Ontario’s new budget: how to get rid of a $10-billion deficit?
Ontario: balancing the books with SWEATED ratepayers
How can Ontario rid itself of a $10.9-billion deficit, as the Liberals promise by 2017/18? Both Finance Minister Charles Sousa and Premier Wynne are adamant it will happen, but many of us ordinary folks, as well as economists, debt rating agencies, etc., are having difficulty seeing how that will be accomplished without either a big tax increase or an across-the-board slashing of ministerial budgets.
The Finance Minister announced the budget will be released April 23, 2015. What should we expect?
Having agonized over the question for some time, I believe the formula Minister Sousa has devised will not sit well with Ontario’s ratepayers and others who dare to consume energy.
The norm for Ontario government programs is: label them with an acronym. Well, maybe ratepayers/taxpayers need an acronym to describe the upcoming budget balancing plans. I suggest SWEATED1. (Sousa Wynne Eliminating All Traces [of the] Enormous Deficit).
To eliminate a $10.9-billion deficit requires politicians to make difficult decisions that might prove detrimental in future elections, but if they are presented as positive change the party’s fortunes may not be harmed.
Here is how we might anticipate what “Revenue Tools” they think may do the job:
Reducing the Ontario Deficit:
Effective January 1, 2016 the OCEB (Ontario Clean Energy Benefit) will be eliminated, saving $1.2 billion for the Treasury. The $1.2 billion “benefit” removed will mean ratepayers pick up those costs. The Province will also garner their (8%) portion of the HST, putting another $100 million towards deficit reduction. Result: the deficit falls to $9.6 billion.

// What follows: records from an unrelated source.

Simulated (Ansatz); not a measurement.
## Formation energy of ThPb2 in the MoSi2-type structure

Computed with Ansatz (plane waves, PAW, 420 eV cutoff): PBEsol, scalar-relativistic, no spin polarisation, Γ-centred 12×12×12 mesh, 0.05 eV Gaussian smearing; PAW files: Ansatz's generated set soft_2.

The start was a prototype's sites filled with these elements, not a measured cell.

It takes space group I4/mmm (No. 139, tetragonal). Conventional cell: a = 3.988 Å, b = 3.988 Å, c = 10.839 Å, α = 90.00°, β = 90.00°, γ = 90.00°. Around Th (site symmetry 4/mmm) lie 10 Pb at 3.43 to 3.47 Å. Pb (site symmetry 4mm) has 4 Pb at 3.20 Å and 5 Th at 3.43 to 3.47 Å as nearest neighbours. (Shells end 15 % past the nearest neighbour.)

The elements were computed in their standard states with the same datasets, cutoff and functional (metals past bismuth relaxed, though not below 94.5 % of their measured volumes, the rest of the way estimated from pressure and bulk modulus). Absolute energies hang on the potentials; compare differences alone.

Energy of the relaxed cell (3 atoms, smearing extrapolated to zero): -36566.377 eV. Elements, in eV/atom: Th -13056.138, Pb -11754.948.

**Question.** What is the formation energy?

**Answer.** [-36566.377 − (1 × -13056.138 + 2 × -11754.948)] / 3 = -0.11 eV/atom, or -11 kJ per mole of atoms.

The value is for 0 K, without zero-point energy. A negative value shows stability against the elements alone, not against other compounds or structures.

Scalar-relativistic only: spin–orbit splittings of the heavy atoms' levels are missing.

Also effective January 1, 2016, the OESP (Ontario Electricity Support Program) starts and ratepayers will be charged with funding it. The estimate is $200 million to cover subsidies for “low-income” ratepayers. Ratepayers will also pick up the HST portion of $16 million. The Ministry of Community and Social Services will cut their budget by $200 million. Result: the deficit is reduced to $9.384 billion.
Effective immediately (announced by the Ministry of Northern Development and Mines) the Northern Industrial Electricity Rate Program became permanent “with continued investment of up to $120 million per year.” Ratepayers will continue to supply those “continued investments” for eternity! This doesn’t affect the deficit reduction but will mean NO rate relief!
Effective July 1, 2014 OPG started to receive regulated rates for unregulated hydro and also paid for IESO induced spillage increasing the annual cost of OPG-supplied hydro by about $250 million, OPG also got approval for a rate increase to cover some of their pension shortfall adding $300 million to power costs. Electricity generated by OPG will cost $600 million more and add $50 million to the province’s HST revenues. Higher profits for OPG means the province could generate $300 million in dividends. Result: the deficit is reduced to $9.034 billion.
Now, OPG are not the only ones to get rate increases as all LDC increased their collective billings by $541 million (2009 to 2013), meaning the province collects their 8% HST portion and the increased profits allows the LDC to pay higher dividends to their municipal owners. This will allow the province to reduce payments to municipalities by $100 million and, together with the HST portion of about $50 million, will further reduce the deficit to $8.884 billion.
Now with Hydro One’s announced partial sale we should look to what the province might generate. A sale of 60% to Provincial Pension Funds: e.g., OMERS, OPB, Teachers, etc., for the $9 billion Ed Clark suggests it would generate, will be allocated thus: $5 billion to pay off what the province owes OEFC for their Hydro One debt and interest and a one-time reduction in the deficit. The balance of $4 billion would be put in the Trillium Trust “infrastructure pot.”. That $9 billion would produce a budget surplus of around $100 million, once the full 60% of Hydro One is sold.
Now to put the budget well over the top, the recent announcement for a “cap and trade” tax on vehicle fluids (gasoline & diesel) of, say, 3 cents/litre would generate about $700 million annually (based on 2013 Statscan Ontario consumption numbers for Ontario). Let’s assume it will raise $300 million annually from other “carbon emitters.” Result: the budget surplus will jump to $1.1 billion.
What this all suggests is Ontario could claim the province is in surplus by $1.1 billion, (the cost to move two gas plants), which they will have done principally on the backs of energy consumers, just as they have in the past!
©Parker Gallant, April 19, 2015
- Oxford defines “sweated labour” as “hard work done under poor conditions for very low wages”.
The views expressed are those of the author and do not represent Wind Concerns Ontario policy.